Holocaust Center Gets Kasztner’s Archive

JERUSALEM (AP) – Israel’s official Holocaust memorial and museum has unveiled the private archives of one of the most contentious Jewish figures from the Holocaust era in an attempt to exonerate the man’s tarnished legacy.

Yad Vashem officials said the material released Sunday should finally put an end to what it said was an unjustified smear campaign against Rudolf (Israel) Kasztner.

Kasztner was hailed by admirers as a Holocaust hero for saving thousands of Jews. But critics reviled him as a collaborator who “sold his soul.” In 1957, after a campaign of vilification, he was assassinated by Jewish extremists.
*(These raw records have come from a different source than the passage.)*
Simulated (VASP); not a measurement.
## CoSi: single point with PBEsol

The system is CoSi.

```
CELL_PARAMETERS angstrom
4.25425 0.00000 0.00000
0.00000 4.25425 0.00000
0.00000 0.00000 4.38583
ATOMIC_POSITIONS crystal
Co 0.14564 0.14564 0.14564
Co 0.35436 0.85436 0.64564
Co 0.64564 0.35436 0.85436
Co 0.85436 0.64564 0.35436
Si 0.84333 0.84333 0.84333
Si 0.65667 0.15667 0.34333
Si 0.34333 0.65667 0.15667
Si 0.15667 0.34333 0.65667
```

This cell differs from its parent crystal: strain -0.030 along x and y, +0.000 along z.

Kasztner, a Zionist leader in Hungary during World War II, headed the Relief and Rescue Committee, a small Jewish group that negotiated with Nazi officials to rescue Hungarian Jews in exchange for money, goods and military equipment.

In June 1944, the “Kasztner Train,” with 1,684 Jews on board, departed Budapest for the safety of neutral Switzerland. Kasztner’s negotiations also saved 20,000 Hungarian Jews by diverting them to an Austrian labor camp instead of a planned transfer to extermination camps, according to Yad Vashem.

Six million Jews were killed by the Nazis during World War II.

“There was no man in the history of the Holocaust who saved more Jews, and was subjected to more injustice than Israel Kasztner,” said Joseph Lapid, chairman of Yad Vashem’s board of directors, himself a Holocaust survivor from Hungary.

“This is an opportunity to do justice to a man who was misrepresented and was a victim on a vicious attack that led to his death,” he said, calling Kasztner “one of the great heroes of the Holocaust.”

Kasztner’s backers say his actions were similar to those of Oskar Schindler, a non-Jew whose efforts to save more than 1,000 Jews were documented in the Oscar-winning film “Schindler’s List.”

But Kasztner’s detractors accused him of colluding with the Nazis to spare a collection of his well-connected and wealthy Jewish friends, while hundreds of thousands of others were being shipped to death camps.

Kasztner moved to Israel after the war and became a top official in the ruling Labor Party. In 1954, local writer Malkiel Grunwald issued a self-published pamphlet that accused Kasztner of being a Nazi collaborator.

The Israeli government sued Grunwald for libel on Kasztner’s behalf, resulting in a trial that lasted two years and riveted the nation. In its verdict, the court acquitted Grunwald of libel and concluded that Kasztner “sold his soul to the German Satan.”

Kasztner insisted all along that his dealings with top Nazi officials, including Kurt Becher, an envoy of SS commander Heinrich Himmler, and Adolf Eichmann, the Gestapo officer who organized the extermination of the Jews, were necessary to save lives.

Kasztner was demonized in the Israeli public. A year after he was killed, Israel’s Supreme Court overturned the lower court’s ruling in the libel case, clearing his name.

Sunday’s ceremony was attended by Suzanne Kasztner, his only child, and by several people who survived because of the “Kasztner Train.”

Kasztner, 61, said the ceremony was another step in the rehabilitation of her father’s name. “I also think that the state of Israel has finally retrieved some of its lost honor over this entire affair,” she said.

Kasztner’s private archives, which were held for research purposes after his death, include three boxes of letters documenting his correspondence with family, Jewish organizations and Nazi officials.

Robert Rozett, director of the Yad Vashem library, said that while Kasztner’s public legacy has remained in question, it has long been established among historians that he acted in good faith.

“This is a man who was engaged in rescue activities,” he said. “Rescue activities during the Holocaust meant being in touch with people who you would not particularly like to invite over to your house to have a cup of coffee.”

Kasztner himself didn’t board his famous train to freedom, instead staying behind and negotiating the further release of Jews, risking his own life.

Rozett said the findings in the archives “support the idea that he was dealing in rescue and not behind-the-scenes deals to sell off Hungarian Jews.”